Excerpts from book:

We call this book Numerical Recipes for several reasons. In one sense, this book is indeed a “cookbook” on numerical computation. However there is an important distinction between a cookbook and a restaurant menu. The latter presents choices among complete dishes in each of which the individual flavors are blended and disguised. The former — and this book — reveals the individual ingredients and explains how they are prepared and combined.

Another purpose of the title is to connote an eclectic mixture of presentational techniques. This book is unique, we think, in offering, for each topic considered, a certain amount of general discussion, a certain amount of analytical mathematics, a certain amount of discussion of algorithmics, and (most important) actual implementations of these ideas in the form of working computer routines. Our task has been to find the right balance among these ingredients for each topic. You will find that for some topics we have tilted quite far to the analytic side; this where we have felt there to be gaps in the “standard” mathematical training. For other topics, where the mathematical prerequisites are universally held, we have tilted towards more in-depth discussion of the nature of the computational algorithms, or towards practical questions of implementation.

We admit, therefore, to some unevenness in the “level” of this book. About half of it is suitable for an advanced undergraduate course on numerical computation for science or engineering majors. The other half ranges from the level of a graduate course to that of a professional reference. Most cookbooks have, after all, recipes at varying levels of complexity. An attractive feature of this approach, we think, is that the reader can use the book at increasing levels of sophistication as his/her experience grows. Even inexperienced readers should be able to use our most advanced routines as black boxes. Having done so, we hope that these readers will subsequently go back and learn what secrets are inside.

If there is a single dominant theme in this book, it is that practical methods
of numerical computation can be simultaneously efficient, clever, and — important
— clear. The alternative viewpoint, that efficient computational methods must necessarily be so arcane and complex as to be useful only in “black box” form, we firmly reject.

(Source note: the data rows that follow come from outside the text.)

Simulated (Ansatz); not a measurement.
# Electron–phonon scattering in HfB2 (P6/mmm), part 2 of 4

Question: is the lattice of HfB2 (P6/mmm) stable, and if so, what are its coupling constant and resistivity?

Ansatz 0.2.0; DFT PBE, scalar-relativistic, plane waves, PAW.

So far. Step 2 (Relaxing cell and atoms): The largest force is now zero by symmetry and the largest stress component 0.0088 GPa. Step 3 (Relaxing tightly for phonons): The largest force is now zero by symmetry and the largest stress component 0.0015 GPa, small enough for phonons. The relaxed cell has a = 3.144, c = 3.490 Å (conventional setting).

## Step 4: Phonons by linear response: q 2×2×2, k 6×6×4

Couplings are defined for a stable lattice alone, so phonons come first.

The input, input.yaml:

Our purpose in this book is thus to open up a large number of computational black boxes to your scrutiny. We want to teach you to take apart these black boxes and to put them back together again, modifying them to suit your specific needs.
We assume that you are mathematically literate, i.e., that you have the normal mathematical preparation associated with an undergraduate degree in a physical science, or engineering, or economics, or a quantitative social science. We assume that you know how to program a computer. We do not assume that you have any prior formal knowledge of numerical analysis or numerical methods.

The scope of Numerical Recipes is supposed to be “everything up to, but not including, partial differential equations.” We honor this in the breach: First, we do have one introductory chapter on methods for partial differential equations (Chapter 19). Second, we obviously cannot include everything else. All the so-called “standard” topics of a numerical analysis course have been included in this book: linear equations (Chapter 2), interpolation and extrapolation (Chaper 3), integration (Chaper 4), nonlinear root-finding (Chapter 9), eigensystems (Chapter 11), and ordinary differential equations (Chapter 16). Most of these topics have been taken beyond their standard treatments into some advanced material which we have felt to be particularly important or useful.

Some other subjects that we cover in detail are not usually found in the standard numerical analysis texts. These include the evaluation of functions and of particular special functions of higher mathematics (Chapters 5 and 6); random numbers and Monte Carlo methods (Chapter 7); sorting (Chapter 8); optimization, including multidimensional methods (Chapter 10); Fourier transform methods, including FFT methods and other spectral methods (Chapters 12 and 13); two chapters on the statistical description and modeling of data (Chapters 14 and 15); and two-point boundary value problems, both shooting and relaxation methods (Chapter 17).